Ellison rules out M&A breather
Got to circle around those SAP wagons
Oracle loves buying companies and it simply can't break/won't break the habit. It's got ambitious growth targets to meet and rivals' market share to take.
Chief executive Larry Ellison and president and chief financial officer Safra Catz today re-committed the company to more mergers and acquisitions to help it hit its goal of 20 per cent earnings annual growth for the next 10 years. In an earnings call today, they announced that Oracle had actually closed fiscal 2007 with a number closer to 30 per cent than 20.
"I expect the [acquisition] pace to continue," Ellison sharply told one curious Wall Street analyst. "Just because we are way ahead doesn't mean we are going to take a nap here," Catz told another sheepish analyst. "The overall goal is the 20 per cent annually. Because we are ahead is not an excuse for not hitting it next year."
The strategy is one of stealth - to surround SAP's applications with Oracle-owned software and convince customers to switch over time, Oracle president Charles Phillips explained. Oracle has bought 30 companies in five years.
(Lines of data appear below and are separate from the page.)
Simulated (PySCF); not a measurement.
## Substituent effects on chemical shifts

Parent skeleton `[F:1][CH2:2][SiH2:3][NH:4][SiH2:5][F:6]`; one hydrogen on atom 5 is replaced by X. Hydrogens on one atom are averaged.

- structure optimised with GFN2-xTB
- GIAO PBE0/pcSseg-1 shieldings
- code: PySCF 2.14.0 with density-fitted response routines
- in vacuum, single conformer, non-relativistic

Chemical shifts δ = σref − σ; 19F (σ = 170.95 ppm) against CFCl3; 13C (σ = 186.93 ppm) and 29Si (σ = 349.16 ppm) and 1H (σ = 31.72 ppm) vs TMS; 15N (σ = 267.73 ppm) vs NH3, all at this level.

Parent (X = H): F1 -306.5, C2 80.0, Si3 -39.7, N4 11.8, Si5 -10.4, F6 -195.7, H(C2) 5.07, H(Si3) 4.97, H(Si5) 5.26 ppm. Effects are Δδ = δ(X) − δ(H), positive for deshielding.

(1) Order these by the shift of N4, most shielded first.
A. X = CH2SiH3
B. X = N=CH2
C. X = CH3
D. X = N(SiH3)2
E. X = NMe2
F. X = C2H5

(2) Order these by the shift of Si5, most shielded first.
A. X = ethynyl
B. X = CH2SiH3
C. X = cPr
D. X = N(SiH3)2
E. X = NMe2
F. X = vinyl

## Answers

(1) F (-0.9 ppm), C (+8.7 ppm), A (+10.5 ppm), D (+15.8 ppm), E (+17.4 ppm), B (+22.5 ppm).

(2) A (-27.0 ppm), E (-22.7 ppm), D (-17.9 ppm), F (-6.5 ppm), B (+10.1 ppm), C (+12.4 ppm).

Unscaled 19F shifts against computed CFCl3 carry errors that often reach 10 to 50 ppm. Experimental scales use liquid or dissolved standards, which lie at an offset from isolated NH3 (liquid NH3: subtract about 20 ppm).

SAP, of course, took its usual position along with BEA, IBM and Microsoft in the competitive shooting gallery that has become Oracle's quarterly results call. Oracle claimed growth at the expense of all four. New license revenues for Oracle's database and middleware increased 18 per cent and applications 13 per cent for the fourth quarter. For the year, database and middleware grew 16 per cent and applications 32 per cent.
Either management was bored or tired on Tuesday's call, as all three steered clear of the customary repeated and personal digs at rivals, and stuck instead to a well-rehearsed market share and customer win recital.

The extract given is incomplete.